I want to prove that a specific object is a line bundle.
Consider a normal variety $X$ and let $E$ be a line bundle on $X$. Denote by $s:X\to E$ the zero section, and consider
$$F=(E\setminus s(X))\times(\mathbb{P}^1\setminus \{0\}))/\mathbb{C}^*,$$
where $\mathbb{C}^*$ act as $t\cdot (x,y)=(tx,t^{-1}y)$, for $x\in E\setminus s(X)$, $y\in \mathbb{P}^1\setminus \{0\}$.
So in my head $F$ is obtained by replacing $0_p\in E_p$, for any $p\in X$, with another point (since $\mathbb{P}^1\setminus\{0\}\simeq \mathbb{C}$, and then I quotient by $\mathbb{C}^*$-action)… I suspect that on the left side, picking an open subset $U$ of $X$, I have $\pi^{-1}(U)\simeq U\times \mathbb{C}$ and I'm considering the action only on $\mathbb{C}$, becuase in principle $X$ may not admit the structure of $\mathbb{C}^*$-variety.

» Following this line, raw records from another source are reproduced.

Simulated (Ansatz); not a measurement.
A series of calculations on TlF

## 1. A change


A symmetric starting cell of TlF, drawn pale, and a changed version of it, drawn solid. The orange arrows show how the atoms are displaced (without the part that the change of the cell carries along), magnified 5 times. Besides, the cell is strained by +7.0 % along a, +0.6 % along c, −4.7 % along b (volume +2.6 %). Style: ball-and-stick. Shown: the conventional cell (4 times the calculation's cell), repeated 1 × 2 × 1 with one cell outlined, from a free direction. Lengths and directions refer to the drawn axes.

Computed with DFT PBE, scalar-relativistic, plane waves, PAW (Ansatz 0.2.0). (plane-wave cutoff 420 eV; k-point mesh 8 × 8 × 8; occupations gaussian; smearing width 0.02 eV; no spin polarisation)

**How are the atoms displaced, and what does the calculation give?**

Claim: $F$ is a line bundle on $X$.
Proof: I don' know how to proceed: I should first define $\phi$, the canonical projection $F\to X$, but even here I'm quite stuck. Moreover I quite don't see how the quotient by the $\mathbb{C}^*$-action is used in order to make $F$ a line bundle.
Edit, second doubt: Later on in the article I linked in the comments it pick the "infinity section divisor" on $s_{\infty}\in\mathcal{O}_X(F)$: now, I know in a line bundle we can consider for istance the zero section $s:X\rightarrow E$, sending $p\mapsto s(p)=0_p\in E_p$, but since we work in a line bundle (i.e., something locally ismorphic to $U\times \mathbb{C}$, we don't have a notion of $\infty$, thus I was wondering what is that iinfinity section divisor they're talking about. I thought we justify it by considering $\mathbb{P}^1\setminus \{0\}$, but after the quotient by $\mathbb{C}^*$ is just $\mathbb{C}$, thus I'm a bit confused.
I know I should post some attempts, but I really don't know where to put my hands. I'd highly appreciate some help.
Best Answer
Let $U\subset X$ be an open set on which $E$ is trivial. Then $E|_U\cong U\times \Bbb C$, so $(E\setminus s(X))|_U\cong U\times \Bbb C^*$, and so $F|_U\cong (U\times \Bbb C^*\times \Bbb C)/\Bbb C^*$, where the action of $\Bbb C^*$ is $t\cdot(u,x,y)=(u,tx,t^{-1}y)$. This quotient is isomorphic to $U\times \Bbb C$: we can represent any point $(u,x,y)$ as $(u,1,\frac{y}{x})$ up to our action of $\Bbb C^*$. This is compatible with transition functions on $E$, so our collection of isomorphisms $F|_U\cong U\times \Bbb C$ patch together in to an honest line bundle.
In response to edit: My guess here is that the infinity section divisor is the map which sends $u$ to $(u,1,\infty)$. Note that the value $1$ is arbitrary: any value in $\Bbb C^*$ will do because the action of $\Bbb C^*$ fixes $\infty$ but can move that second value around to anything you want. Under the isomorphism detailed above ($\Bbb P^1\setminus\{0\} \cong \Bbb C$ by sending the coordinate $z\mapsto \frac1z$), this turns out to be the zero section divisor of $F$.